3.0 will include a major storage engine rewrite<https://issues.apache.org/jira/browse/CASSANDRA-8099> and materialized views<https://issues.apache.org/jira/browse/CASSANDRA-6477>.


We're splitting things up this way because we don't want to block the features that are already complete while waiting for 8099 (the new storage engine).  Releasing them now as 2.2 reduces the risk for users (2.2 has a lot in common with 2.1) and allows us to stabilize that independently of the upheaval from 8099.


After 3.0, we'll take this even further: we will release 3.x versions monthly.  Even releases will include both bugfixes and new features; odd releases will be bugfix-only.  You may have heard this referred to as "tick-tock" releases, after Intel's policy of changing process and architecture independently<http://www.intel.com/content/www/us/en/silicon-innovations/intel-tick-tock-model-general.html>.


The primary goal is to improve release quality.  Our current major "dot zero" releases require another five or six months to make them stable enough for production.  This is directly related to how we pile features in for 9 to 12 months and release all at once.  The interactions between the new features are complex and not always obvious.  2.1 was no exception, despite DataStax hiring a full time test engineering team specifically for Apache Cassandra.


We need to try something different.  Tick-tock releases will dramatically reduce the number of features in each version, which will necessarily improve our ability to quickly track down any regressions.  And "pausing" every other month to focus on bug fixes will help ensure that we don't accumulate issues faster than we can fix them.

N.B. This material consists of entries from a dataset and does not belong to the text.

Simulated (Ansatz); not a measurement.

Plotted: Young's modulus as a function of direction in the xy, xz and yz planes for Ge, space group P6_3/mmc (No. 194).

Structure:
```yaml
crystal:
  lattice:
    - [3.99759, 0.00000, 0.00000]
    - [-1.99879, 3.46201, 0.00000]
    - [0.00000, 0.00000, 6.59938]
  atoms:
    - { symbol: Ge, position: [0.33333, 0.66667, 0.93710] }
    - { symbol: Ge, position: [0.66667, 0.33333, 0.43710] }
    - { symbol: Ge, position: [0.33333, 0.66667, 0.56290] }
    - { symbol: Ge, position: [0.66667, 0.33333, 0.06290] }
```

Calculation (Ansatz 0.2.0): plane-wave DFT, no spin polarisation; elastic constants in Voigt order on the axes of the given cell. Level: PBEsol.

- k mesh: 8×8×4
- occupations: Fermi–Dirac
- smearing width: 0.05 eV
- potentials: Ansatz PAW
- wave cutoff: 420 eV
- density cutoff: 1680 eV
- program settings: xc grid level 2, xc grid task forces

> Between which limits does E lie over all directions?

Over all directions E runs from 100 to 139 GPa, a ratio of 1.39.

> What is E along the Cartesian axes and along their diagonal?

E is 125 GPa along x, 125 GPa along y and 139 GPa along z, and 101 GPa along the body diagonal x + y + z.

Tick-tock will also prevent situations like the one we are in now with 8099 delaying everything else.  Users will get to test new features almost immediately.


To get there, we are investing significant effort in making trunk "always releasable," with the goal that each release, or at least each odd-numbered bugfix release, should be usable in production.  We’ve extended our continuous integration server to make it easy for contributors to run tests against feature branches<http://www.datastax.com/dev/blog/cassandra-testing-improvements-for-developer-convenience-and-confidence> before merging to trunk and we’re working on more test infrastructure<https://docs.google.com/document/d/1Seku0vPwChbnH3uYYxon0UO-b6LDtSqluZiH--sWWi0> and procedures<https://docs.google.com/document/d/1ptr47UQ56N80jqL_O6AlE67b0STyn_cVp2k5DTv-OMc> to improve release quality.  You can see how this is coming along in our May retrospective<https://docs.google.com/document/d/1GtuYRocdr9luNdwmm8wE84uC5Wr6TvewFbQtqoAFVeU/edit>.


We are also extending our backwards compatibility policy to cover all 3.x releases: you will be able to upgrade seamlessly from 3.1 to 3.7, for instance, including cross-version repair.  We will not introduce any extra upgrade requirements or remove deprecated features until 4.0, no sooner than a year after 3.0.


Under normal conditions, we will not release 3.x.y stability releases for x > 0.  That is, we will have a traditional 3.0.y stability series, but the odd-numbered bugfix-only releases will fill that role for the tick-tock series -- recognizing that occasionally we will need to be flexible enough to release an emergency fix in the case of a critical bug or security vulnerability.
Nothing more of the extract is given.